The Montezuma Orchard Restoration Project preserves history of apples for the future

Jude Schuenmeyer in Montezuma Orchard up the McElmo Canyon west of Cortez on Aug. 30, 2021. (Hart Van Denburg/CPR News)
Schuenemeyer sees heritage fruit trees as an economic opportunity for the Four Corners region

The Montezuma Orchard Restoration Project can be described as many things: an agricultural project, an economic development project, a history project — even an apple scavenger hunt.

Jude and Addie Schuenemeyer founded MORP in 2014. It has several orchards in Montezuma County. The Schuenemeyers’ own orchard and nursery in McElmo Canyon grows more than 200 different apple varieties.

One of their main goals is to preserve every kind of apple grown in Colorado.

Sometimes that involves a treasure hunt — like the Schuenemeyers when he set out to find the Thunderbolt apple.

Jude Schuenemeyer said he’d originally seen it in a real estate guide for the Montezuma Valley from the early 1900s. The guide said it grew well on the land and was beloved by the people who lived there.

So he did some digging, talking to people who live in the area where it was grown.

He eventually found the Thunderbolt in the remnant of an old orchard, but it still took a while before they were able to confirm it was the real deal.

“We went and took cuttings and grafted all of them and then started growing them out here,” Schuenemeyer said, gesturing to his orchard where heritage apple trees are spaced far apart to give their root systems room to grow. “And over time we recognized one of those apples matched a Thunderbolt that we had gotten from a place north of Cortez.”

Apples yet to be picked at Montezuma Orchard up the McElmo Canyon west of Cortez on Aug. 30, 2021. (Hart Van Denburg/CPR News)

Jude Schuenemeyer is passionate about passing on Thunderbolt apples and the rest of Montezuma county’s fruit-growing legacy to future generations.

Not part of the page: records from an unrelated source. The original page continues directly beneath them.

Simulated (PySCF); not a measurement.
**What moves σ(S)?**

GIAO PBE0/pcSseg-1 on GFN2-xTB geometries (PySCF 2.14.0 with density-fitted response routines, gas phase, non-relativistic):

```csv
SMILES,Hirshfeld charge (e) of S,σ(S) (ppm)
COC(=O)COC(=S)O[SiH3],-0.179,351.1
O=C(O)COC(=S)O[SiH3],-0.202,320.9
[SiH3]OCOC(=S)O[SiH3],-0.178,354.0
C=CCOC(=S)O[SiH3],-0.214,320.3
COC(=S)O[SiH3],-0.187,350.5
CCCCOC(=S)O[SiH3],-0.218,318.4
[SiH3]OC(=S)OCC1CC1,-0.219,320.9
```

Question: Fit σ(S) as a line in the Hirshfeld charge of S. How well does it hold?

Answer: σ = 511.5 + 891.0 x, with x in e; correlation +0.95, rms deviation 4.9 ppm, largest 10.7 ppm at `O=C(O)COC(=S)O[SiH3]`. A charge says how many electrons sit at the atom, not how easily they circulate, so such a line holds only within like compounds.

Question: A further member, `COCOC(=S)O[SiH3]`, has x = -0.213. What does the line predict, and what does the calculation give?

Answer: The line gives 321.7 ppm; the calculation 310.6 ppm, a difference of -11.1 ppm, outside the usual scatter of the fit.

“These are living things. These are the work of people. These are the dreams of people," he said. "These are the good or the bad ideas of people for so many years, and these are ideas about how to be self-sufficient and how to be fed had to do the most basic functions of a human being.”

He’s also acutely aware that before settlers planted apple orchards in McElmo Canyon in the mid-1800s, Indigenous people who lived and practiced agriculture there were forced out. MORP now gives some of its trees to the Navajo Nation and Ute Mountain Ute Tribe.

Schuenemeyer sees heritage fruit trees as an economic opportunity for the Four Corners region.

MORP recently bought a mobile apple press, and Schuenemeyer hopes that will give fruit growers in Montezuma county a chance to supply juice to nearby cideries.

“The cider press gives us the ability now to take this fruit and really put it into a product that people can have and take and enjoy, and farmers can make money again with it,” he said.

The Montezuma Orchard Restoration Project also uses the history of apples in Colorado as a way to preserve the land and the crops for the future. They plant trees in the hopes that the trees will last a hundred years into the future. And they want to do it in a sustainable way.

“Any time, any place that we can get orchards going and get trees in the ground, we feel like we can help people,” Schuenemeyer said. “Every time we get to dig a hole, we feel like we’re impacting the future in a positive way.”

The nursery at Montezuma Orchard. These saplings were about a finger’s length long in January.